Why Night Of The Living Dead Was Mired In Controversy After Release

Over the years, George Romero's "Night of the Living Dead" has been the subject of countless homages, full-on remakes, and critical analyses. In October 2021, a new animated version of it came to home media, and that's just one example of how it's the gift that keeps on shambling. Because its distributor forgot to add a copyright notice to it, Romero's original 1968 film is now in the public domain. It's also in the National Film Registry and has its place in history as well.

"Night of the Living Dead" wasn't the first of its kind, but it was instrumental in jump-starting a new sub-genre of horror: the zombie movie. Romero looked to Richard Matheson's 1954 novel "I Am Legend" for inspiration, long before Will Smith ever fought Darkseekers in the loose film adaptation of the same book. Matheson's post-apocalyptic vampires became Romero's world-ending zombies, so you could almost say zombies are vampire offshoots — the flip side of an unholy communion where the undead will eat the flesh and drink the blood of hapless human victims.

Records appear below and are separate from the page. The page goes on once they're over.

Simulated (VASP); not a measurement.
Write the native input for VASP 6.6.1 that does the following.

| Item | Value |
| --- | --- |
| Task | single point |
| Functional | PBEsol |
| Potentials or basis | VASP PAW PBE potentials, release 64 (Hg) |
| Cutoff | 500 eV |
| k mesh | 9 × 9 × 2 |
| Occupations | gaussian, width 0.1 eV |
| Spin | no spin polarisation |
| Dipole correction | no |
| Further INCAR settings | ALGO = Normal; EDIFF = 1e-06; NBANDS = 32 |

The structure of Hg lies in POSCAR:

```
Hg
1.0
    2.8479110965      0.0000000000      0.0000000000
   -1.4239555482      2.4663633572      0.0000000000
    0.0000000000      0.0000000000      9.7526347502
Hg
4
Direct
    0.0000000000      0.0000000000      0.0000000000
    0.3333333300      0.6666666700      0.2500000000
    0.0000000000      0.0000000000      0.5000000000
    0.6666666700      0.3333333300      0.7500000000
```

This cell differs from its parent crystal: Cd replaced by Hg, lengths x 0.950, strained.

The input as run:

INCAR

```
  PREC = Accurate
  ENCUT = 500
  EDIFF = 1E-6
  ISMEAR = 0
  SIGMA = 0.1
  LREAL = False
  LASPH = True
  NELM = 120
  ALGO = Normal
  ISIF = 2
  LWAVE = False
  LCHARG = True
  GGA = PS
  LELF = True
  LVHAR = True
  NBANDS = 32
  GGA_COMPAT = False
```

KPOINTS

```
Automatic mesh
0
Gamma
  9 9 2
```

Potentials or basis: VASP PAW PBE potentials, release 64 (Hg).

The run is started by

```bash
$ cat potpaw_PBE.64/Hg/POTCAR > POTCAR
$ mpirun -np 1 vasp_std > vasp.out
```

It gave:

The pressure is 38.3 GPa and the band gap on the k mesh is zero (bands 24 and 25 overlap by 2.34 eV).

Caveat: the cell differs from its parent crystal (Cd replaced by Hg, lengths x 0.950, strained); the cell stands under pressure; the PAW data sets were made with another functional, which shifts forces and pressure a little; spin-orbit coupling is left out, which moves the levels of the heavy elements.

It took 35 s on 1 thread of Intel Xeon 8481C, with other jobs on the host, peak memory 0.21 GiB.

Zombies also draw inspiration from Haitian folklore, but if nothing else, "Night of the Living Dead" is often viewed as the starting point for contemporary zombie films with contemporary themes. The movie came during a time of great social upheaval in the 1960s, and it wasn't always such a stone-cold classic in people's minds.

A Human Barbecue and Death by Daughter

Made on a scrappy budget of $114,000, "Night of the Living Dead" still stands as one of the most successful independent films ever made. As The Take observes, it pushed the envelope of onscreen violence in ways that might seem quaint now, but that were shocking to audiences at the time. This is one reason why it was so controversial.

As the zombie apocalypse unfolded in and around a Pennsylvania farmhouse, a new level of gore opened up, with the taboo of cannibalism lingering in the background. This is nowhere more evident than the scene where zombies descend en masse on a truck, reaching for the remains of two young lovers who have burned to death inside. The zombies wander off with their pieces of cooked human meat and the camera shows them in close-up as they chow down on barbecued body parts.

The film also shows a zombified little girl named Karen devouring her father and killing her mother with a trowel. This was decades before the "Karen" meme entwined the name in everyday racial microaggressions, though racial matters go to the heart of what made "Night of the Living Dead" so controversial.

Romero's film put a Black man in a house with white people and made him the hero, blowing up the butler stereotype and the incipient cliché of a horror film where the expendable Black character dies first. It showed the forceful protagonist, Ben (played by Duane Jones), punching white men and killing white zombies. Yet the movie's racial dynamics go unspoken in the script. It's all in the subtext.

Night of the Living Dead's Racial Dynamics

In the documentary "Horror Noire," available to stream on Shudder and AMC+, Tony Todd — Candyman himself — revealed that Romero had told him, "The role [of Ben] wasn't written Black. Duane just happened to be the best actor to show up on that day." However, casting a Black actor during the civil rights era, a time when protests and social unrest were sweeping the nation, made every bit of conflict between Ben and the other survivors, especially the white beta male, Harry (Karl Hardman, also a co-producer), more racially charged.

"Horror Noire" also reveals that Romero was driving to New York City when he heard the news of Martin Luther King, Jr.'s assassination on the radio. He had the "Night of the Living Dead" film cans in the trunk of his car, complete with an ending where a posse of good old boys misidentify Ben as a zombie and casually gun him down from afar. Years later, Jordan Peele would subvert this ending in "Get Out," knowing that the audience could already mind-map a similar outcome for his own Black protagonist, Chris (Daniel Kaluuya).

In the meantime, Romero's zombie movie — appropriately filmed in black-and-white — envisioned a reality where law enforcement agencies mobilize to "search out and destroy the marauding ghouls," which are coded as Other and subjected to the mob-justice mentality. It played right into memories of lynchings, police brutality and bias, and the real horrors of American history. No wonder the movie was so controversial.